Swallow the air by Tara June Winch


cover image Louis Braille Audio, 2006. 3 CDs

Age 14+ Tara June Winch's narration of her novel leaves the listener breathless with the beauty of her lyrical language as she describes the sea and the land with loving detail. Her voice gains a lilting quality and gives the prose a poetic feeling that is wonderful to listen to. This is such a contrast to the almost matter-of-fact voice that she uses to recount the huge and often disturbing themes that the book explores: drug and alcohol abuse, domestic violence, single parents and searching for identity.

This is the story of fifteen year old May who, with her brother Billy, goes to live with Aunty when their mother dies. They both are searching for their place in the world and find it increasingly difficult to live with Aunty and her abusive partner. When Billy disappears after a violent episode, May decides to find her father and trace her aboriginal identity. Her journey takes her to the Northern Territory and the outback and through the people she meets, she discovers what family means and where she belongs.
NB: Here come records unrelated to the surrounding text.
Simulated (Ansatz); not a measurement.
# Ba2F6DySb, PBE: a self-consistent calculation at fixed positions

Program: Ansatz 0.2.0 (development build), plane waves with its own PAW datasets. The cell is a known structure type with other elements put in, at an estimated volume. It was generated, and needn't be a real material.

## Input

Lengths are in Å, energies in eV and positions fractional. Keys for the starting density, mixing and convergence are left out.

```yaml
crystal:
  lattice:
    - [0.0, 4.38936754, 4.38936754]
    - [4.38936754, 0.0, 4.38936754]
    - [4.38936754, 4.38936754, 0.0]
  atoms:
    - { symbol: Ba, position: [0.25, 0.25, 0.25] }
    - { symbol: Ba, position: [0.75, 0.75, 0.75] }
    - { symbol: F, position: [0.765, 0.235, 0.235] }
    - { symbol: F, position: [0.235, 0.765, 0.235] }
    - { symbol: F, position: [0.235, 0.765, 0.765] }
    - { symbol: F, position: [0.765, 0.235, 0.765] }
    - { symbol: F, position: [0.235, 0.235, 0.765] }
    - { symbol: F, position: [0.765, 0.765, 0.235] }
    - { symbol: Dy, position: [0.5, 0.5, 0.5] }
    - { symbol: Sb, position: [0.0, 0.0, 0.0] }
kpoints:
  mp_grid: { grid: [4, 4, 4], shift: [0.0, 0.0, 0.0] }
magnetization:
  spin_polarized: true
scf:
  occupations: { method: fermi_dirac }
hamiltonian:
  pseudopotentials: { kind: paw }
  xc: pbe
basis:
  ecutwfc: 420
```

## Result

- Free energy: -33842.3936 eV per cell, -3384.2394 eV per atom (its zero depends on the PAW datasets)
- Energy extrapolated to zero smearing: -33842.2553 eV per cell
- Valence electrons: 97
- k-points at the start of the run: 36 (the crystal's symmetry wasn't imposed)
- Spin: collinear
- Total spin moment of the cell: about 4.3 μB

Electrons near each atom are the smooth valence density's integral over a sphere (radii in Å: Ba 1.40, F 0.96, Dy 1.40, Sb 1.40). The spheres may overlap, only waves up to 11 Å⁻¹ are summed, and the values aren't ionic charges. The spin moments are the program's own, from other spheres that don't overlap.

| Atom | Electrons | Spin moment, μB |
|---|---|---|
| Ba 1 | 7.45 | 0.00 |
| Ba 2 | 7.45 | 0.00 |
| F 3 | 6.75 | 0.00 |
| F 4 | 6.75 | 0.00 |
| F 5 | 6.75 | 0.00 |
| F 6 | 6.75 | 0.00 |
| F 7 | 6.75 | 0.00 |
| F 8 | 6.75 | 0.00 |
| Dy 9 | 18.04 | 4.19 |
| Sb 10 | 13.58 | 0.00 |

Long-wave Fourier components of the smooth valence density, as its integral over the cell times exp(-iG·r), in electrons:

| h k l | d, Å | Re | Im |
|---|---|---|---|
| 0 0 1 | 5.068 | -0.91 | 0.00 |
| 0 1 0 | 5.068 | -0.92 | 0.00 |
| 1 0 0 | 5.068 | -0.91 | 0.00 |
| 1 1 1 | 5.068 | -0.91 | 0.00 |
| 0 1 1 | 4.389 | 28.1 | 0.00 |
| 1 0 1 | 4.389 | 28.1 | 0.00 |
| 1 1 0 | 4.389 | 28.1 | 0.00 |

Listeners will gain an understanding of what it is like to be a young girl straddling two worlds, with a 'head-sick' Aboriginal mother and a white father who has abandoned her. We all need acceptance and family and this reading will help its listeners recognise those who love us and whom we love.

The author, of Wiradjuri, Afghan and English heritage, is the 2004 Winner of the David Unaipon Award for Indigenous Writers. This quality audio production could be listened to as a series of inter-linked short stories or as a whole and would be a very valuable addition to texts looking at adolescents coming of age and Aboriginal experience. Highly recommended.